Herman Moll, The world described or, a new and correct sett of maps: shewing the several empires, kingdoms, republics ... in all the known parts of the earth (1709-20)
This 1714 map by the Dutch cartographer Herman Moll is an early and striking example of the intellectual and cultural repackaging of Scotland as the northern region of the new Great Britain. The work was dedicated to the Secretary of State for Scotland, John Erskine, earl of Mar, who had helped to steer the Union through the Scottish parliament. It is ironic that a year after the publication of this map, Mar led the 1715 Jacobite revolt.

The new political and economic relationship with England affected Scotland in a number of practical and symbolic ways.

The immediate impact of the Union ranged from complex arrangements for the adoption of English currency in Scotland to proclamations ordering the suppression of anti-Union demonstrations in Glasgow, Edinburgh and Dumfries.

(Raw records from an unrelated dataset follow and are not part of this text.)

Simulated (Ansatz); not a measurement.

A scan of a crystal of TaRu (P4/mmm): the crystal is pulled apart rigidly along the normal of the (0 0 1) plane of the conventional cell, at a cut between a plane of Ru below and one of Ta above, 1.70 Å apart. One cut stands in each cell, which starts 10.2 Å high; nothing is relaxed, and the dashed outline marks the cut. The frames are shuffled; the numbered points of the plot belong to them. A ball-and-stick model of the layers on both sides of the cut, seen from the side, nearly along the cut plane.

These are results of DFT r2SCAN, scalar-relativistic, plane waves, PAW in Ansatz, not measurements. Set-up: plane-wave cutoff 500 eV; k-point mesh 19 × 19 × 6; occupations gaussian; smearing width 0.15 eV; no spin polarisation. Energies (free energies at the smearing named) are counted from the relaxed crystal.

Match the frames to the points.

In late 1706 crowds in Dumfries were observed "insolently Burning, in the face of the Sun and the presence of the Magistrats, the Articles of Treaty betwixt our two Kingdoms". An official clampdown was ordered through proclamations posted to mercat crosses throughout Scotland outlawing all "Tumultuary and Irregular Meetings".

Though the outcome of the 1707 Union is usually viewed in terms of elite politics, its influence was soon felt in everyday life. Even the way in which Scots measured their food and drink changed, with the introduction of English weights and measures in an effort to standardise and regulate the economy.

The Union altered Scotland in other more subtle ways. Though the country retained many of its pre-existing intellectual, economic and religious links with continental Europe, the kingdom was increasingly influenced by English trends. The country was also re-interpreted in geographic terms as 'North Britain'.